The crude-oil sell-off hurt. But the numbers were still good.

Matt Phillips

The Q3 earnings season is nearly done and dusted, with Walmart’s report in the bag today.

Results from big retailers — Target comes tomorrow — are traditionally are seen as more or less the end of the earnings crucible, though late reporter Nvidia’s numbers after the close Wednesday have understandably assumed a new prominence as the symbolic end of the earnings parade.

All told, the earnings results are what we thought they were: a slowdown from the breakneck pace of Q2, but nothing drastic.

They were up about 5%, and just a smidge better than the expected 4%. (They almost always are better than expected, due to corporate executives’ tendency to underpromise and overdeliver in order to help engineer a favorable share-price reaction.)

The giant profits produced by companies in the S&P 500 information-technology sector — buoyed by Apple, Microsoft, and Broadcom — and communication-services sector — which includes Alphabet and Meta — have been the key contributors to bottom-line growth this quarter.

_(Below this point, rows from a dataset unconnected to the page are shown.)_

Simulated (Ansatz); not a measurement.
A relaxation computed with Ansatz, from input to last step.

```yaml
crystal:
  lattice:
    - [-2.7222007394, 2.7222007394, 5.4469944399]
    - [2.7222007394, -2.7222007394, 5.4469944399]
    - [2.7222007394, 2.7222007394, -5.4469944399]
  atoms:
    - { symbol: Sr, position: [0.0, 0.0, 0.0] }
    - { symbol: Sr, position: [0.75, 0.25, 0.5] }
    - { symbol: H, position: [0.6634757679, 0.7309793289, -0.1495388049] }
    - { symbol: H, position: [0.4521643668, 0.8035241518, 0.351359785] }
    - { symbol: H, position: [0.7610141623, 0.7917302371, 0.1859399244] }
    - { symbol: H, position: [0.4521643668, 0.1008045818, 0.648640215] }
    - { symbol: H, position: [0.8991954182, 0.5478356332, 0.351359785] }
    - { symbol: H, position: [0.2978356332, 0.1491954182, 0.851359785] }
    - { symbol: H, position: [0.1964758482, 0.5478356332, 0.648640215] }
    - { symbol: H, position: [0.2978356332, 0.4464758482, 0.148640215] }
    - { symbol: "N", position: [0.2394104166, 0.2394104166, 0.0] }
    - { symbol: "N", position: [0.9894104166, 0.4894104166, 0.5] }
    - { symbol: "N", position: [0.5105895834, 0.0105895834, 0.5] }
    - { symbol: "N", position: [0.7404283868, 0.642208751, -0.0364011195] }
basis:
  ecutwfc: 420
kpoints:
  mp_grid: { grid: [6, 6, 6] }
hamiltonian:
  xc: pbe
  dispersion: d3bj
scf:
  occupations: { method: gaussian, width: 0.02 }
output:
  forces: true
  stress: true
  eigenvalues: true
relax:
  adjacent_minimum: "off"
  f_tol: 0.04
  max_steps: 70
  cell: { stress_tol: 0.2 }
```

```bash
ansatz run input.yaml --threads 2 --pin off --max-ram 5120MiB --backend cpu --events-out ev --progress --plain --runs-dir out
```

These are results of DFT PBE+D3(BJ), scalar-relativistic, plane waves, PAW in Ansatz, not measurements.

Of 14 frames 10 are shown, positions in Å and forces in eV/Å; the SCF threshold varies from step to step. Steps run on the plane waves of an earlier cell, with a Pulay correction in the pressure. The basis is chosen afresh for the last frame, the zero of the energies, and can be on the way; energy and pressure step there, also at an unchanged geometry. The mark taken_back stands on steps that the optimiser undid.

Meanwhile, the downturn in crude-oil prices and energy-sector profits has been the drag on results in Q3. US crude dropped nearly 25% from where it was in September 2023, and Q3 earnings shrank roughly 25% for companies in the S&P 500 energy sector compared to the same period in 2023.

Of course, given the insane scale of Nvidia’s bottom line, the chipmaker’s report will make a mark on the final numbers for the index.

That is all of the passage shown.